Causes
Each clue points to different causes, so we need to be able to examine the combinations and eliminate the non-applicable causes. In most cases, we will need to run scripts on the databases to determine which potential cause is the culprit for the given incident, but there may be some cases where we can figure it out without needing scripts.
Potential causes
- Lock contention
- Long-running transactions
- Expensive queries
- Idle connections
- VACUUM is not running/running continuously
- Redis falling over (e.g. running out of memory)
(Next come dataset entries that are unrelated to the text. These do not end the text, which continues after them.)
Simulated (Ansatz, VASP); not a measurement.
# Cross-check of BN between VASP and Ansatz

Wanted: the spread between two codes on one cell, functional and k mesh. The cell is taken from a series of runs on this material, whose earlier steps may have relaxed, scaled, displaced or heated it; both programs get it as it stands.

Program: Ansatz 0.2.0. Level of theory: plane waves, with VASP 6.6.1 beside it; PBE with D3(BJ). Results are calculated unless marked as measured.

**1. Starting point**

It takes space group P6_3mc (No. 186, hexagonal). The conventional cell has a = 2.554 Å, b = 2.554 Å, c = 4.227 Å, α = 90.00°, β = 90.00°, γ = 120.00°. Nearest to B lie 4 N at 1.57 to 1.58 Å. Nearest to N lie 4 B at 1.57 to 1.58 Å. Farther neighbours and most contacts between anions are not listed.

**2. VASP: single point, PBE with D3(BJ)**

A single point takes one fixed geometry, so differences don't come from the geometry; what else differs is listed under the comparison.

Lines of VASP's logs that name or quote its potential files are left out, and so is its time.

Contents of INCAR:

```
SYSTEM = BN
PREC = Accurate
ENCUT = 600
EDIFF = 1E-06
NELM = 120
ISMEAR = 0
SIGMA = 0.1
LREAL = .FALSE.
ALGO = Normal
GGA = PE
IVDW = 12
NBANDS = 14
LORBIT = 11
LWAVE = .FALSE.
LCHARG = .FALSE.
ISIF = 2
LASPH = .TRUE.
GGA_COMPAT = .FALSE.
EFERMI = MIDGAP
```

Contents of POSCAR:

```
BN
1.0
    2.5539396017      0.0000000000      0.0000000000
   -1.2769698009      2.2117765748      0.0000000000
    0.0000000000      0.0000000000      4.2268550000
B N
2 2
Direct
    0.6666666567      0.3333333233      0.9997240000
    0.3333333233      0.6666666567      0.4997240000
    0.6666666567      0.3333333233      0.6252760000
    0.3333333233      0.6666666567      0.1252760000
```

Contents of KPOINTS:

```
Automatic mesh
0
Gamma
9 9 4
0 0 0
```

- PostgreSQL is in recovery
Lock contention
This issue arises when two or more queries attempt to acquire the same lock or conflicting locks on rows in the DB. It is usually quite easy to rule this one out, as the following query will show if any queries are blocking others due to conflicting locks:
SELECT
activity.pid,
activity.usename,
activity.query,
blocking.pid AS blocking_id,
blocking.query AS blocking_query
FROM
pg_stat_activity AS activity
JOIN pg_stat_activity AS blocking ON
blocking.pid = ANY(
pg_blocking_pids(activity.pid)
)
ORDER BY
blocking_id;
If a query is blocking other queries, we’ll need to decide whether or not it’s safe to cancel the query. This can result in data loss, so it should ideally be used as a last resort.
Long-running queries
See which ones are taking the longest:
SELECT
pid,
datname,
usename,
application_name,
client_hostname,
client_port,
backend_start,
query_start,
query,
state
FROM
pg_stat_activity
WHERE
state = 'active'
ORDER BY
backend_start ASC;
To investigate slow queries, it is important to run EXPLAIN ANALYSE on them. IMPORTANT: using the ANALYSE keyword actually executes the query, so it is only safe to use on SELECT queries. For queries that UPDATE, INSERT, or DELETE, only use EXPLAIN. Working through the output of EXPLAIN ANALYSE is beyond the scope of this doc at present. More on this will be included in the future.
Expensive queries
Expensive queries are not necessarily slow queries, although they usually end up being slow. The bigger problem with expensive queries is that they consume more resources than the system can spare, which slows down other processes and can lead to the instance running out of memory. In extreme cases, an expensive query can start to fill the instance’s buffer memory, and this can lead to snowballing effects, such as this one which hit us last year: The bufferIO wait events continued to grow, even once all of the queries which seemed to be causing the issue had been cancelled. In this instance, we needed to restart the reader instance, which is not ideal.
Idle connections
Idle connections still consume memory, and if enough of them hang around they can cause other processes to get slower. They can be found by looking at pg_stat_activity:
SELECT
pid,
usename,
pg_stat_activity.query_start,
now() - pg_stat_activity.query_start AS query_time,
query,
state,
wait_event_type,
wait_event
FROM
pg_stat_activity
WHERE
(
now() - pg_stat_activity.query_start
) > INTERVAL '5 minutes';
The state will report as idle, which generally means that the connection is being held but not used. This can occur for a number of reasons, including RDS Proxy pinning the connection. In general, there will always be some number of connections in the idle state, but if there are more than usual it can signal a deeper problem.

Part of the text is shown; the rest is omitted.